In 2005, Google entered into partnerships with other companies and government agencies to improve production and services. Google announced a partnership with NASA Ames Research Center to build up 1,000,000 square feet (93,000 m²) of offices and work on research projects involving large-scale data management, nanotechnology, distributed computing, and the entrepreneurial space industry. Google also entered into a partnership with Sun Microsystems in October to help share and distribute each other's technologies. The company entered into a partnership with Time Warner's AOL, to enhance each other's video search services.

The same year, the company became a major financial investor of the new .mobi top-level domain for mobile devices, in conjunction with several other companies, including Microsoft, Nokia, and Ericcson among others. In September 2007, Google launched, "Adsense for Mobile", a service for its publishing partners which provides the ability to monetize their mobile websites through the targeted placement of mobile text ads, and acquired the mobile social networking site, Zingku.mobi, to "provide people worldwide with direct access to Google applications, and ultimately the information they want and need, right from their mobile devices."

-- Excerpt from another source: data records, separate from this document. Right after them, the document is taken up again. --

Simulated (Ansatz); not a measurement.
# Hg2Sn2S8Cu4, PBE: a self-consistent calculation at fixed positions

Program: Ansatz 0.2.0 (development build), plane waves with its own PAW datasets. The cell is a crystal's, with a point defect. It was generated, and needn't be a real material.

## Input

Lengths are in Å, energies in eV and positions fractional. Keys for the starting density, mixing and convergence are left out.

In 2006, Google and News Corp.'s Fox Interactive Media entered into a US$900 million agreement to provide search and advertising on the popular social networking site, MySpace.

Products

Google has created services and tools for the general public and business environment alike; including Web applications, advertising networks and solutions for businesses.

Advertising

Most of Google's revenue is derived from advertising programs. For the 2006 fiscal year, the company reported US$10.492 billion in total advertising revenues and only US$112 million in licensing and other revenues. Google AdWords allows Web advertisers to display advertisements in Google's search results and the Google Content Network, through either a cost-per-click or cost-per-view scheme. Google AdSense website owners can also display adverts on their own site, and earn money every time ads are clicked.

Applications

Google is well-known for its web search service, which is a major factor of the company's success. As of August 2007, Google is the most used search engine on the web with a 53.6% market share, ahead of Yahoo! (19.9%) and Live Search (12.9%). Google indexes billions of Web pages, so that users can search for the information they desire, through the use of keywords and operators. Google has also employed the Web Search technology into other search services, including Image Search, Google News, the price comparison site Google Product Search, the interactive Usenet archive Google Groups, Google Maps, and more.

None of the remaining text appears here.